Photo: Julie Leutz
Sure, you can get just about any book in both hardcover or softcover editions. But if you want to buy a copy of Pamela Leutz’s The Thread That Binds: Interviews with Private Practice Bookbinders and you have a do-ityourself attitude, there’s a third, less common, option: loose, unbound sheets. “A book about bookbinders,” Leutz explains, “is a good book to bind.”
She ought to know. Leutz has been binding books for more than 30 years, and teaching others to do so for nearly as long.
Leutz discovered bookbinding through her ex-husband, who worked for his family’s bookbinding supply company. When they moved to Dallas, she enrolled in a bookbinding class at the local craft guild, and eventually traveled to Switzerland to study with master bookbinder Hugo Peller.
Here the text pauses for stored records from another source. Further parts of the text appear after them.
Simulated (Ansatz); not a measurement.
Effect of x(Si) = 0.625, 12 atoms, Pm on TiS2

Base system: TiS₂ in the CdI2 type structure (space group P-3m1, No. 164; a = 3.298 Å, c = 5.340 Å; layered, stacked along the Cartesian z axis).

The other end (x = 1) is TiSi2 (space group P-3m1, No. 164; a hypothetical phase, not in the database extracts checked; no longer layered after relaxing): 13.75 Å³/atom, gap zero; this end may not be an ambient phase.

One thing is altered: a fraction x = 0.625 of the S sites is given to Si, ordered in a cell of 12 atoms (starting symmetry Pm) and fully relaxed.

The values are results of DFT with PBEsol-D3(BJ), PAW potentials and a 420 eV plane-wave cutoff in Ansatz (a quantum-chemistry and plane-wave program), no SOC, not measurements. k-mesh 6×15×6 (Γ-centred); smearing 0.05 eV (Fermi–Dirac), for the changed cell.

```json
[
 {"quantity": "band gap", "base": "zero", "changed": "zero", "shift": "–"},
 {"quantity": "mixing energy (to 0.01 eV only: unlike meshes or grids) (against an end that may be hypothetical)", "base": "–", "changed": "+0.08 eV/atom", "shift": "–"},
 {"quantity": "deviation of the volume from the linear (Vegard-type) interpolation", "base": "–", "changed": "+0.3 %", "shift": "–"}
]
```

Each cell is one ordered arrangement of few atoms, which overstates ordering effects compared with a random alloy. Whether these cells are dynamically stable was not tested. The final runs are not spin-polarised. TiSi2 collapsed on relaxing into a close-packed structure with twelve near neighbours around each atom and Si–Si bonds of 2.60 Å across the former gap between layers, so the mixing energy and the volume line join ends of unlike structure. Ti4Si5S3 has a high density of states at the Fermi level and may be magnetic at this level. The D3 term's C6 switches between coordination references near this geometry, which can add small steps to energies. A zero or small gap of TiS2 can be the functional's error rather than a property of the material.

Working under Peller’s direction from morning ‘til night for a solid month was transformative. “He helped me believe that I could be a bookbinder, too,” Leutz says. In 1985, she began binding professionally, creating everything from fine-leather bindings of limited-edition books to intricate “design” bindings for personal journals and photo albums. (The latter resemble works of art, and cost as much: One custom “book in a box” that Leutz crafted for a photographer ran $700.) She also took up teaching–first at the Dallas Museum of Art and then at the craft guild where she got her start.
In 2007, Leutz moved to Colorado Springs to be near one of her grown daughters. The local market for bookbinding was limited–few people will spend $500 to bind a book when they can buy a mass-produced soft cover at the local bookstore for $15–so she found steady administrative work at Colorado College, where she is now assistant to the dean of the college and faculty.
Still, Leutz yearned to make her living as a full-time bookbinder. So she set out to interview as many professionals as she could, in hopes of learning their secrets. What began as a personal investigation soon grew into a full-fledged book project. “It just snowballed,” she says. “I didn’t plan it; it just happened.”
The Thread That Binds includes interviews with 21 bookbinders. They are a diverse lot–which isn’t surprising, given the range of skills and knowledge they are required to cultivate. You can’t bind historic manuscripts, for example, without knowing something about the chemistry of leather, wood, and paper, much less the fonts and ornaments used in different eras. “It draws an intelligent crowd,” says Leutz. “You have to be a mechanic, an engineer, and an artist.”
You also need a day job. Leutz discovered that few of her subjects actually made a living through bookbinding alone. So she decided to let her avocation remain just that, binding on the side, teaching classes at The Press at Colorado College, and publishing her book–one that her colleagues can use as fodder for their own labors of love.
Leutz is fashioning a custom binding for the book that will be featured in an exhibit at the Lone Star Chapter of the Guild of Book Workers in 2011, and she has invited her interviewees to do the same. Chances are good that more than a few will respond, for the strongest thread that binds her subjects is their shared passion for bookbinding.